I need better tools. I've read the other topics. I've tried out each profiler listed in each topic. There simply has to be something better than these junky and expensive options, or ludicrous amounts of work for almost no gain. To further complicate matters, our code is heavily threaded, and runs a number of Qt Event loops, some of which are so fragile that they crash under heavy instrumentation due to timing delays. Don't ask me why we're running multiple event loops. No one can tell me.
Are there any options more along the lines of Valgrind in a windows environment?
Is there anything better than the long swath of broken tools I've already tried?

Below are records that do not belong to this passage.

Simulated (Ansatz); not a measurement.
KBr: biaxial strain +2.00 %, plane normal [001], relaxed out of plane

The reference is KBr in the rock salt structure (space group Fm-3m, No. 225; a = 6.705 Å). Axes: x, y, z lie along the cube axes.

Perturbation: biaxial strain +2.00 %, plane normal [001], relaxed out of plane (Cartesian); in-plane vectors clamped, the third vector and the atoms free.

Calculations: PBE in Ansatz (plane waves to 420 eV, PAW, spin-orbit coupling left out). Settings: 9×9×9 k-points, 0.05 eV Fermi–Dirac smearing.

Is there anything designed to integrate with Qt, perhaps with a useful display of events in queue?
A full list of the tools I tried, with the ones that were really useful in italics:
AQTime: Rather good! Has some trouble with deep recursion, but the call graph is correct in these cases, and can be used to clear up any confusion you might have. Not a perfect tool, but worth trying out. It might suit your needs, and it certainly was good enough for me most of the time.
Random Pause attack in debug mode: Not enough information enough of the time.
A good tool but not a complete solution.
Parallel Studios: The nuclear option. Obtrusive, weird, and crazily powerful. I think you should hit up the 30 day evaluation, and figure out if it's a good fit. It's just darn cool, too.
AMD Codeanalyst: Wonderful, easy to use, very crash-prone, but I think that's an environment thing. I'd recommend trying it, as it is free.
Luke Stackwalker: Works fine on small projects, it's a bit trying to get it working on ours. Some good results though, and it definitely replaces Sleepy for my personal tasks.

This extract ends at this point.